By J.M. DeMatteis (writer), Mike Zeck (pencils), Bob McLeod (inks), Mike Zeck and Ian Tetrault (colors), Rick Parker (letters)
The Review: Because of the recent “Grim Hunt” storyline in Amazing Spider-Man (and, frankly, to wash the taste of “OMIT” out of my brain), I thought this would be an excellent time to look back on what, in my mind, just might be the single greatest Spidey story ever told.
I really shouldn’t be as big a fan of this story as I am: I don’t care for overly dark or noirish stories, overwrought emotion irritates me, and Spidey himself has never been at the top of my ‘favorite heroes’ list. The way Spider-Man is often written comes off (to my ear) as too immature and naive. I’m sure these are some of the same character aspects that make him charming and endearing to so many, but it has never particularly worked for me. To top it off, I’m really not a fan of breaking up a cohesive story between multiple comic book titles. This isn’t an issue when reading the book collected in a trade like this, but it still irks me in general principle.
And yet, I can’t help but love this book. It stands as final proof to me that a serialized comic book can hold just as much literary merit and value as a novel, poem, or other written work of art. The story, characters and symbolism are absolutely epic, in the Homeric sense of the term. Kraven’s Last Hunt feels more like an ancient myth with a Spider-Man mask loosely draped over it than it does a comic book, and I mean that as the highest sort of complement. The combination of DeMatteis’ writing and Zeck’s pencils tap into something very deep and primal here, and create a book and a story that is far more than the sum of its parts.
The major key to what makes this work is the characterization and the writing. The dialog flows effortlessly and—against all odds, naturally—between Kraven’s lofty, self-assured poetry, Spider-Man’s blue collar, down to Earth shock and anger, and Vermin’s simple, animalistic expressions of craving. Not only are these characters beautifully and deftly crafted as individuals with wants, needs and goals of their own, they function as fully realized archetypes which fit in seamlessly to the grand, almost mythic tone that runs through the surface-level grit and realism of the story.

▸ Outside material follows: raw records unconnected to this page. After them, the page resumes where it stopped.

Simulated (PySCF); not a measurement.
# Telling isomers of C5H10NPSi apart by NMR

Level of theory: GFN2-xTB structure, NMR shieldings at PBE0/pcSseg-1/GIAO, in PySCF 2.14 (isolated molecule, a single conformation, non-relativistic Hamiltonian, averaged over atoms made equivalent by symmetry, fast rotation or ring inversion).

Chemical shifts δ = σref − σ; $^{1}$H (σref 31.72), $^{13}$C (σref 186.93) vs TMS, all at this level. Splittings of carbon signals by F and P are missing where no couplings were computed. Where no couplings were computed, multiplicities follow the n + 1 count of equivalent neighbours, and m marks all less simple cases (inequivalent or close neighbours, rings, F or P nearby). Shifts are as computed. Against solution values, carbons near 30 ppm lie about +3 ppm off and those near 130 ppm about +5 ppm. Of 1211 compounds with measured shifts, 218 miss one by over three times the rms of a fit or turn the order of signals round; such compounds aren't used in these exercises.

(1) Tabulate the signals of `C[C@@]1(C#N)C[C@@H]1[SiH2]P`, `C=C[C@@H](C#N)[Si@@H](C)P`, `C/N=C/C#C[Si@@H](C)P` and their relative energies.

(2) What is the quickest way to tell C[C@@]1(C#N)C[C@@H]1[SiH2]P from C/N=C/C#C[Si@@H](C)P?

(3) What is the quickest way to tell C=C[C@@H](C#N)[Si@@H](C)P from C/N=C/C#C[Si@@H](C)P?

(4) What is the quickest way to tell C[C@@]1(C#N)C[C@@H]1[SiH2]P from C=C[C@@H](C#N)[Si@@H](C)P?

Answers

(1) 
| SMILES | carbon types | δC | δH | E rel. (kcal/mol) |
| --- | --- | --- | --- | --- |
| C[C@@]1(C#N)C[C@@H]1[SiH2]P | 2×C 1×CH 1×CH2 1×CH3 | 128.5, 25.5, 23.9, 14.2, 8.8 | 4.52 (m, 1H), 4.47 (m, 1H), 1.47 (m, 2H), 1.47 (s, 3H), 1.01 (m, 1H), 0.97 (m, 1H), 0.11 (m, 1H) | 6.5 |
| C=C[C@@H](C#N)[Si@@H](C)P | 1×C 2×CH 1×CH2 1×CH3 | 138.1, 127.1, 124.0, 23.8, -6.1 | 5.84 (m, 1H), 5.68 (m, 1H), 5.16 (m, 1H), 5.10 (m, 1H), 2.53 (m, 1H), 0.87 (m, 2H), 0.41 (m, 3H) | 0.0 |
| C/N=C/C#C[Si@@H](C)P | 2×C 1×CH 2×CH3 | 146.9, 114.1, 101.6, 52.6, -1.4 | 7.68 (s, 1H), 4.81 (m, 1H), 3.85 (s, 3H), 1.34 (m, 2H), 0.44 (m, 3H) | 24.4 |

In addition to the fantastic writing, the artwork helps set this story apart from its peer as well. Both Zeck’s pencils and Zeck and Tetrault’s colors create a fantastically dark and eerie world drenched in shadows and symbolic imagery. From the first glimpse of Kraven on the first page (covered in blood-red light and smoke) to his completely creepy (but strangely affecting) fight with a spider-monster, to the climactic spread of Spidey breaking out of his grave, to the rampage Spider-Man goes on in Kraven’s mansion, to the underground sewer scenes that are so dank you can almost smell it, the book is chock-full of page after page of outstanding artwork that meshes with the written storytelling with rarely-achieved aptness. The iconic nature of so many of the images—to say nothing of the way several of the stick with you (just try to forget the panels of Kraven bathing in a roomful of live spiders)—speak to just how important the visuals are to this story. For as excellent as the writing is, were the words paired with another style or quality of art, this book would be unable to reach the creative heights that it does.
In addition to the panel layouts and images themselves being so fantastic, the art does many little things right as well. Take, for example, the scene in which Spider-Man escapes from his grave and confronts Kraven for the first time. Kraven (and these are minor spoiler, so beware if you’re trying to avoid such things) refuses to fight, and acts completely nonplussed by Spider-Man’s attempts to goad him into a battle. Although his face is completely covered by a mask, you can completely read the abject confusion Spider-Man is feeling at Kraven’s uncharacteristically docile response to his attack. And although it’s easy enough to tell whether Kraven or Peter Parker is wearing the Spider-Man suit at any given time thanks to the narration and dialogue, the exacting way in which their physicality is depicted would allow you to differentiate between them even if the entire book was silent. They may be wearing identical suits, but the art team makes it a simple matter to tell Peter Parker’s lithe athleticism from Kraven’s hulking, brute force.
Conclusion: Kraven’s Last Hunt is not only one of the quintessential Spider-Man arcs of all time, but one of the best stories ever told in the medium. I hold it up alongside Watchmen as one of the most exemplary demonstrations of what comic books are capable of, and why they are so viable and important as an art form. An absolute must-read for any comic book fan, regardless of your feelings about Spider-Man or Kraven as characters. It’s that good, and that important.